I hiked 50 trails in 2020, a majority of them in Western North Carolina. It’s not an easy feat, and many of those hikes were done during the winter months when road and trail conditions are wet, cold and icy.

I wasn’t sure how much hiking I’d actually want to do through the winter because of the weather, but the truth is hiking in the winter is still better — in my mind — than being cooped up at home, going to the gym or doing a cardio video in front of my TV. There’s just something beautiful and serene about the trails this time of year. 

There’s no better silence than when you’re on the trail in the dead of winter with the sun shining through the bare trees or reflecting on the water. When it’s that quiet, you can really hear the earth talking back to you. 

Winter hiking is an adventure, but it can also be more dangerous than it is during the other seasons and you should be prepared for the worst at all times whether you embark on a 2-mile hike or 10 miles because anything can happen. 
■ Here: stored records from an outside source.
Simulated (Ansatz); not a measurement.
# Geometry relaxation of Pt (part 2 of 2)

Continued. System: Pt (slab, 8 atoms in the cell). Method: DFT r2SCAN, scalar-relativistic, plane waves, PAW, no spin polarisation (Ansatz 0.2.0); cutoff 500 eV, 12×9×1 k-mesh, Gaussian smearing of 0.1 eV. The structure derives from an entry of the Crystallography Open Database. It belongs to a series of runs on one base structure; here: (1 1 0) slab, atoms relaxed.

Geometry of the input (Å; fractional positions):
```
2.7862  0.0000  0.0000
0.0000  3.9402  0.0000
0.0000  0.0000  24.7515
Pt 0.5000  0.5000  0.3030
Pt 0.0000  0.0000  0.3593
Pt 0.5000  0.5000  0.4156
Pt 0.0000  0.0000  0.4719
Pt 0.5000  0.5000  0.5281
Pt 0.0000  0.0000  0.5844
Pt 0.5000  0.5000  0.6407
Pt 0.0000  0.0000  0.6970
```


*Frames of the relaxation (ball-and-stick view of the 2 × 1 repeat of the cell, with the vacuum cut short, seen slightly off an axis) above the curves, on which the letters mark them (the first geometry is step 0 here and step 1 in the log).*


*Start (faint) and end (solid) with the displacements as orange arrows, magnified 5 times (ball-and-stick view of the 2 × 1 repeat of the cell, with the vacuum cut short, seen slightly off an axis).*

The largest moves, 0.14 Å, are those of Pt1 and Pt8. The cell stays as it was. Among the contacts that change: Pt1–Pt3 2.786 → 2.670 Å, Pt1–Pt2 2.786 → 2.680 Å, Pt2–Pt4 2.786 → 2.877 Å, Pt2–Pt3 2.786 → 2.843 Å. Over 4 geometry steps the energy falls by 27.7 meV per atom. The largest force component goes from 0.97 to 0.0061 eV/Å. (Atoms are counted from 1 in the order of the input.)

Just last week I was hiking Cat Gap Trail to John Rock with my sister and brother-in-law. There was still snow on the ground and black ice on the trail you had to look closely for or you couldn’t see it. Just about the time my brother-in-law made a comment about how surely all of us were bound to bust our ass at least once that day, I placed my foot on a big rock that had a thin but solid layer of ice on top of it. Foot when out from under me and I felt on my back on the rock. I caught myself with my left wrist and luckily my backpack with an internal bladder broke my fall. Otherwise, I might have seriously injured my back. 

Adrenaline got me back up pretty quickly and I continued on the trail until the shock wore off and then I had to sit down because I was really dizzy and out of breath. I was thankful for wearing fleece leggings under my hiking pants or my ass would have been freezing from the wet ground I fell on and I was thankful for the extra jacket I’d brought with me to give me a good place to sit down when I needed a break. 

After a few minutes of catching my breath and drinking some water, I was able to continue on and we completed the 6-mile loop, but it could have been worse. Given how clumsy I am, my husband says it’s a miracle I haven’t injured myself more in the last year of hiking. 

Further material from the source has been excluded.